Altitude Resources Inc. announces acceptance of filing statement in respect of qualifying transaction with Altitude Resources Ltd.
TORONTO, Feb. 7, 2013 /CNW/ - Further to its news release of January 2, 2013, Altitude Resources Inc. (formerly the TSX Venture Exchange capital pool company Triumph Ventures III Corporation) (TSXV: TVP.P) (the "Corporation") is pleased to confirm that the TSX Venture Exchange (the "TSXV") has accepted for filing the Corporation's amended filing statement (the "Amended Filing Statement") in respect of its qualifying transaction (the "Qualifying Transaction") with Altitude Resources Ltd. ("Altitude").

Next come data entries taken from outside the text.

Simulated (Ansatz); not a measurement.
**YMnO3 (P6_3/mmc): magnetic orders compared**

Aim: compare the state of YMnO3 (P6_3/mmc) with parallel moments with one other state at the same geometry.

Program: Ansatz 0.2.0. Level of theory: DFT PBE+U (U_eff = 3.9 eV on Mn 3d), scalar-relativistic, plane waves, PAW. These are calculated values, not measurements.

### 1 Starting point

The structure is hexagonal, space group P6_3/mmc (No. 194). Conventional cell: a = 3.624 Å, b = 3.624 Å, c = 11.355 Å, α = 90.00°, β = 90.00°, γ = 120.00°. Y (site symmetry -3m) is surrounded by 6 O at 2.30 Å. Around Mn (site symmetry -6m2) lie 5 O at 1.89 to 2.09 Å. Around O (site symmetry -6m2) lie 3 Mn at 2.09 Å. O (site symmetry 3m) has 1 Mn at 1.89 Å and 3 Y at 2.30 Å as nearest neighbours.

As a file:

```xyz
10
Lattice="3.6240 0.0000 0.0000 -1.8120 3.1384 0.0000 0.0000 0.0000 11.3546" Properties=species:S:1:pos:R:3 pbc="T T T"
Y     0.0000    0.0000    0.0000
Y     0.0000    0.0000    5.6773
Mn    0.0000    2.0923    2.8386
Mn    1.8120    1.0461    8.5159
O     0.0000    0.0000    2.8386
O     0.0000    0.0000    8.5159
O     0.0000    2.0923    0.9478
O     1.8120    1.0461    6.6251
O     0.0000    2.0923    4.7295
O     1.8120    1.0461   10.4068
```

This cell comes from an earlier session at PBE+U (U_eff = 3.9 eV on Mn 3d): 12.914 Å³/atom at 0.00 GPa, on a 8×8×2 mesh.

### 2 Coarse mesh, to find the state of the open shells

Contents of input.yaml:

The Corporation has now filed all final documents with the TSXV, including the Amended Filing Statement, and expects to receive final TSXV approval ("Final Approval") on February 13, 2013 and commence trading on Friday, February 15, 2013 under its new name "Altitude Resources Inc." and its new symbol "ALI". The Amended Filing Statement in respect of the Qualifying Transaction was filed in accordance with Policy 2.4 of the TSXV on SEDAR at www.sedar.com on February 5, 2013.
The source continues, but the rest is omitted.